There are some basic conventions regarding a screenplay format that have to be adhered to. To a novice, these rules may seem strange but as he begins to learn the ropes, they become an essential part of the trade. The style of formatting differs between a spec script and a shooting script. A shooting script is what the crew uses while the teleplay a movie is under production and generally follows a more stringent style of formatting. This is because a larger number of crew members are going to be using it, requiring a standard platform for understanding, utilization or making revisions if need be. Accepted styles for screenplay format may vary from one country to another.
A typical screenplay format follows certain rules governing its:
1. Slug line or scene heading
3. Name of the character
In general, the script is so structured that one page of it equates to one minute on the screen. The font used in a screenplay format is 12 point, Courier.
Slug line – Every time the scene changes, it calls for a new slug line. A slug line includes description of whether the scene is indoors (INT.) or outdoors (EXT.), its location and time of the day. A hyphen is used to separate the location and the time.
Action – This describes what the characters do. It is always written in present tense. The pace of the action should be reflected in the selection of words.
Name and dialogue – This consists of who speaks what and how. The name of the main character is always written in capitals and is 3.7 inches from the left. Dialogues are to be placed 6 inches from the left edge of the page. Parenthesis in a screenplay format is used to tell the reader what the character is doing simultaneously as he speaks.

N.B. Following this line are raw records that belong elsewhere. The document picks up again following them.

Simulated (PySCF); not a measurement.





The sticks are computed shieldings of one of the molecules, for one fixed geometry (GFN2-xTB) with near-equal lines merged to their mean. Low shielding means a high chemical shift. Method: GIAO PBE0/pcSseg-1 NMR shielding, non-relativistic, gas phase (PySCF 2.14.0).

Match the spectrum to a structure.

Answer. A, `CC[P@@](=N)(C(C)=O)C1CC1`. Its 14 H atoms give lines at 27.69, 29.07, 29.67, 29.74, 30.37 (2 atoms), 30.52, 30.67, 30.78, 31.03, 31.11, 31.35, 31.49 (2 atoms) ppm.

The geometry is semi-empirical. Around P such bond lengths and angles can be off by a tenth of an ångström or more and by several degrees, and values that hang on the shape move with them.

Cover page – In a screenplay format, the cover page should have the name of your script in caps and centrally aligned, leave double space, write “by” and your name. The size of the paper is important, being 8.5 x 11 inches always with a margin of 1.5 inches at the left and the other three of 1 inch each.
Between a character’s name and dialogue there is single spacing while double spacing is used for everything else. Never number the scenes or try to include directions for the crew members or the characters. CONT’D is used when a scene ends but the same character continues to speak or act. The covers must be left blank. The entire script is bound together with #5 ACCO brass fasteners or screw brads.